RE: https://toot.cafe/@nolan/115622706069488954

Those of you who are not web devs (good choice) may not quite appreciate what this means.
You know how websites are loads slower now, and don't work without JavaScript? Well, one of the big (dubious) arguments made in favour of this transition was that you download a bunch more code first, but then it'll make everything faster once you're there. It's front loading.
What @slightlyoff has shown is that this is not relevant, because people don't stay on the sites long enough to get the benefit.
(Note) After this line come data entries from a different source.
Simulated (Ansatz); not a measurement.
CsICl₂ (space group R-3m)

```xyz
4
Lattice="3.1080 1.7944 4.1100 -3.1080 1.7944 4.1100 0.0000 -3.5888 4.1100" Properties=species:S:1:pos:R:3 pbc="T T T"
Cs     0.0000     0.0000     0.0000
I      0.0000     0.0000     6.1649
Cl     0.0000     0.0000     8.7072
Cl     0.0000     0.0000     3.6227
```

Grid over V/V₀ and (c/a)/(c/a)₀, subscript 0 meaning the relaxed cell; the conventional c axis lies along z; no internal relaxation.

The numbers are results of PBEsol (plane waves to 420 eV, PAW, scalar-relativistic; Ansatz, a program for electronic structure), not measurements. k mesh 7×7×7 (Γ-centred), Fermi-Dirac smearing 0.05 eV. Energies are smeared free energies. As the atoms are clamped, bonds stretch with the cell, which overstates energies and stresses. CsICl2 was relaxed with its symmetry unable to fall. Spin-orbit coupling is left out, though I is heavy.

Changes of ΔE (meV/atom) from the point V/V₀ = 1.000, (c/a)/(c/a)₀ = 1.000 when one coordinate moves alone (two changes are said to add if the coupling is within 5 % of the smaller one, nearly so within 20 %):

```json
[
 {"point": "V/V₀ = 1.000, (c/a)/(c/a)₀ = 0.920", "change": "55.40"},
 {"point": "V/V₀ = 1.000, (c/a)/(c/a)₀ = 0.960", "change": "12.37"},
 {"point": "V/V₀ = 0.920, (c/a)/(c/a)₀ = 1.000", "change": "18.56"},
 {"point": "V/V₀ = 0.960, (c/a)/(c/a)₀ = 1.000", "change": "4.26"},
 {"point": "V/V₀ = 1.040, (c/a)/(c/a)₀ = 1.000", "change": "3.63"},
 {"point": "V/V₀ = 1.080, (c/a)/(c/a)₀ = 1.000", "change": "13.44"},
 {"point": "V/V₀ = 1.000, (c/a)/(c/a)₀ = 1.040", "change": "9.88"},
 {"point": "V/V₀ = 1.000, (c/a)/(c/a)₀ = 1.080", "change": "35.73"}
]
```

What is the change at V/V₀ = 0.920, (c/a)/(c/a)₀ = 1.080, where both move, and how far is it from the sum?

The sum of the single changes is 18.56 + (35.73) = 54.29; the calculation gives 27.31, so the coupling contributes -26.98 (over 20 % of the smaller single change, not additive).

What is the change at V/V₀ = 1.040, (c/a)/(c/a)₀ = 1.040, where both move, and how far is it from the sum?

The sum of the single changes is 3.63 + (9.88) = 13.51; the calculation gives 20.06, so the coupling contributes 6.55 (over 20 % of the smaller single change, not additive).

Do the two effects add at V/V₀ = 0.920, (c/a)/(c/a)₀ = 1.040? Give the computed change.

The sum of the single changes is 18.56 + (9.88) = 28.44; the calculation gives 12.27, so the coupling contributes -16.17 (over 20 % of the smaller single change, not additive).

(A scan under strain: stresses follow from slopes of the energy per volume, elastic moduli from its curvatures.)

as @nolan goes on to say, he is very sceptical that this supposed "benefit" was ever actually true (and I am too), but _even if it is true_, it doesn't _happen_; people get all this front loaded code in the expectation that they'll be hanging around for ages and so it'll be worth it, and then they don't hang around for ages and it wasn't. They get kicked in the teeth up front on the assumption they'll do 100 things, and then they do 1 thing and that's it.
@nolan this is like if all the shops made you buy a kilogram of nutmeg when you only need a teaspoon, because "it's cheaper in the long run". Only if I want a kilo of your nutmeg, ̶w̶e̶b̶s̶i̶t̶e̶s̶ shops, and I don't. I want a teaspoon of your nutmeg. At most.
@sil @nolan This reminds me of how a few Windows versions ago Microsoft seemed fixated on optimizing speculative pre-caching, so you never had much free RAM, and every time you started an app it had to swap a lot out to disk. You got a major performance boost just by disabling the pre-caching, but updates kept re-enabling it. I'm not sure whether they stopped doing it or just everyone switched to SSDs so you don't notice as much.